The book’s first act begins immediately where the last one ended, with the PCs now ready to turn against their patron, Cardinal Thorn. Indeed, at this point Thorn is already making preemptive strikes against them, whether the PCs have antagonized him or not, as his paranoia (and failure to act in accordance with the strict dogma of Hell) has already pushed him to the edge. The first act is therefore a mixture of dealing with Thorn’s agents as they attempt to kill the PCs and bargaining with his former associates to usurp his position. It’s here that the PCs manage to deal with the contract they signed way back in Book One, and the manner in which a particular loophole is exploited is quite diabolical indeed.

This part of the book features a sidebar wherein the author admits to this act’s repetitive nature – roughly a half-dozen encounters with outsiders teleporting in to either talk or fight. He mentions, wisely in my opinion, that you might want to consider spacing at least some of these out – this is good advice, but may be hard to put into practice; as I read it, only the last section can really bet set later in the adventure. Virtually all of the rest are required for setting things up. Also, the third section struck me as somewhat awkward, as it’s incumbent on a character from the previous Book having escaped alive – this is a bit tenuous for me; something should have been put in there to make this more definitive.

The book’s second act takes a detour, as the PCs now regroup and meet up with the Fifth Knot to gain some new intelligence on another old foe. The paladin Sir Richard has his story detailed here in full (something that takes a surprising three pages, and brings up another small complaint I have – at this point the PCs will only have met Sir Richard in combat once. There are supposed to be other instances where they come near each other, but these are easily downplayed unless the GM takes steps to play up the paladin’s accomplishments. This section, which covers his story in one place, makes it easier to do that; I just wish this had been highlighted earlier).

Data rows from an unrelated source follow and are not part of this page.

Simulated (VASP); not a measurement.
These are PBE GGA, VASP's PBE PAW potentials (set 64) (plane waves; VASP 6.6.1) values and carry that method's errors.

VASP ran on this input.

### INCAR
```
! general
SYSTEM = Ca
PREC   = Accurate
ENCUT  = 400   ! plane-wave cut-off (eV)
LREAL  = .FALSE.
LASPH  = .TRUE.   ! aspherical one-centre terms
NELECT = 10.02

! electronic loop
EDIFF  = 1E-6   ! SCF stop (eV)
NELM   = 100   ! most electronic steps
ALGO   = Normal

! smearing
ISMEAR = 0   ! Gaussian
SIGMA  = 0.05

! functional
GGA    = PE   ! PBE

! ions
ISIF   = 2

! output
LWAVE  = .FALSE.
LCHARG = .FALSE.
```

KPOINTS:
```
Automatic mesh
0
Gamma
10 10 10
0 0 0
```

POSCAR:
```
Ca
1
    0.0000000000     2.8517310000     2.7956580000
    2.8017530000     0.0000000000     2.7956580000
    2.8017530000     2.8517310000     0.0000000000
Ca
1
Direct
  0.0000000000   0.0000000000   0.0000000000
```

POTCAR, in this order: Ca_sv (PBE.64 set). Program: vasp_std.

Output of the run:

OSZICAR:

Of more pressing concern is that the paladin is currently on the Isle of Chargammon, attempting to secure funds for the army Princess Bellinda is trying to raise. The PCs must race there, overcome him and his company of knights, and make a decision as to whether they can try and kill their righteous foe once and for all, or something far more sinister.

This second act is the built-in “downtime” between the first act and the rest of the adventure. While it does have some combat, only the last part (with Richard and his fellows) is truly a threat to the PCs; far more important is what they do with the intelligence they gain, and what they do with Richard after his defeat. This islargely setting the direction for where to go next.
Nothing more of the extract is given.